Improving GroupBy.map with Dask and Xarray#

Patrick Hoefler

2024-11-21

4 min read

This post was originally published on the Xarray blog.

Running large-scale GroupBy-Map patterns with Xarray that are backed by Dask arrays is an essential part of a lot of typical geospatial workloads. Detrending is a very common operation where this pattern is needed.

In this post, we will explore how and why this caused so many pitfalls for Xarray users in the past and how we improved performance and scalability with a few changes to how Dask subselects data.

What is GroupBy.map?#

GroupBy.map lets you apply a User Defined Function (UDF) that accepts and returns Xarray objects. The UDF will receive an Xarray object (either a Dataset or a DataArray) containing Dask arrays corresponding to one single group. Groupby.reduce is quite similar in that it applies a UDF, but in this case the UDF will receive the underlying Dask arrays, not Xarray objects.

The Application#

Consider a typical workflow where you want to apply a detrending step. You may want to smooth out the data by removing the trends over time. This is a common operation in climate science and normally looks roughly like this:

def detrending_step(arr: DataArray) -> DataArray:
    # important: the rolling operation is applied within a group
    return arr - arr.rolling(time=30, min_periods=1).mean()
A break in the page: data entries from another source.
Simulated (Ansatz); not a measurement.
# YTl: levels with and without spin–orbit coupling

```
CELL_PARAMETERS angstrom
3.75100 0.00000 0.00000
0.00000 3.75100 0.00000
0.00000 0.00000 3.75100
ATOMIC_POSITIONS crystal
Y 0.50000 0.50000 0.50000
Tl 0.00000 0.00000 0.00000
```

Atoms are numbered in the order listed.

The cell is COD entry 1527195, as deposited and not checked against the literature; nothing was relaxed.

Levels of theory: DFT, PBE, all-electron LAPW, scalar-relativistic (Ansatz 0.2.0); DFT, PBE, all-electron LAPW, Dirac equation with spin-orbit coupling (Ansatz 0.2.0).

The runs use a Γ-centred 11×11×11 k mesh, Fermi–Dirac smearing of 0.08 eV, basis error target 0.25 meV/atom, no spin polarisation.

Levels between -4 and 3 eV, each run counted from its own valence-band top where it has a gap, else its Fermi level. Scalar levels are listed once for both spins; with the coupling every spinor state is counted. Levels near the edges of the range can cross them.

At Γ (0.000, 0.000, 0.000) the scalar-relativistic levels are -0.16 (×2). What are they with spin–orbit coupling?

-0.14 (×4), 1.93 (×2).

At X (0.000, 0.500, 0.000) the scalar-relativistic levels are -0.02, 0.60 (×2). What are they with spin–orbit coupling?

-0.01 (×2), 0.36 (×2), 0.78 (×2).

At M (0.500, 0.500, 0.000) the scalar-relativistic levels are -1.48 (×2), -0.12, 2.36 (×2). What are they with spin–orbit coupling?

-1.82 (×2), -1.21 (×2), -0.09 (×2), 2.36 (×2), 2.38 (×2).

data.groupby("time.dayofyear").map(detrending_step)

We are grouping by the day of the year and then are calculating the rolling average over 30-year windows for a particular day.

Our example will run on a 1 TiB array, 64 years worth of data and the following structure:

Python repr output of 1 TiB Dask array with shape (1801, 3600, 233376) split into 5460, 250 MiB chunks of (300, 300, 365)

The array isn’t overly huge and the chunks are reasonably sized.

The Problem#

The general application seems straightforward. Group by the day of the year and apply a UDF to every group. There are a few pitfalls in this application that can make the result of this operation unusable. Our array is sorted by time, which means that we have to pick entries from many different areas in the array to create a single group (corresponding to a single day of the year). Picking the same day of every year is basically a slicing operation with a step size of 365.

Schematic showing an array sorted by time, where data is selected from many different areas in the array to create a single group (corresponding to a specific day of the year).

Our example has a year worth of data in a single chunk along the time axis. The general problem exists for any workload where you have to access random entries of data. This particular access pattern means that we have to pick one value per chunk, which is pretty inefficient. The right side shows the individual groups that we are operating on.

One of the main issues with this pattern is that Dask will create a single output chunk per time entry, e.g. each group will consist of as many chunks as we have year.

This results in a huge increase in the number of chunks:

Python repr output of a 1 TiB Dask array with nearly 2 million, 700 kiB chunks.

This simple operation increases the number of chunks from 5000 to close to 2 million. Each chunk only has a few hundred kilobytes of data. This is pretty bad!

Dask computations generally scale along the number of chunks you have. Increasing the chunks by such a large factor is catastrophic. Each follow-up operation, as simple as a-b will create 2 million additional tasks.

The only workaround for users was to rechunk to something more sensible afterward, but it still keeps the incredibly expensive indexing operation in the graph.

Note this is the underlying problem that is solved by flox for aggregations like .mean() using parallel-native algorithms to avoid the expense of indexing out each group.

Improvements to the Data Selection algorithm#

The method of how Dask selected the data was objectively pretty bad. A rewrite of the underlying algorithm enabled us to achieve a much more robust result. The new algorithm is a lot smarter about how to pick values from each individual chunk, but most importantly, it will try to preserve the input chunksize as closely as possible.

For our initial example, it will put every group into a single chunk. This means that we will end up with the number of chunks along the time axis being equal to the number of groups, i.e. 365.

Python repr output of a 1 TiB Dask array with 31164, 43 MiB chunks

The algorithm reduces the number of chunks from 2 million to roughly 30 thousand, which is a huge improvement and a scale that Dask can easily handle. The graph is now much smaller, and the follow-up operations will run a lot faster as well.

This improvement will help every operation that we listed above and make the scale a lot more reliably than before. The algorithm is used very widely across Dask and Xarray and thus, influences many methods.

What’s next?#

Xarray selects one group at a time for groupby(...).map(...), i.e. this requires one operation per group. This will hurt scalability if the dataset has a very large number of groups, because the computation will create a very expensive graph. There is currently an effort to implement alternative APIs that are shuffle-based to circumvent that problem. A current PR is available here.

The fragmentation of the output chunks by indexing is something that will hurt every workflow that is selecting data in a random pattern. This also includes:

  • .sel if you aren’t using slices explicitly

  • .isel

  • .sortby

  • groupby(...).quantile()

  • and many more.

We expect all of these workloads to be substantially improved now.

Additionally, Dask improved a lot of things related to either increasing chunksizes or fragmentation of chunks over the cycle of a workload with more improvements to come. This will help a lot of users to get better and more reliable performance.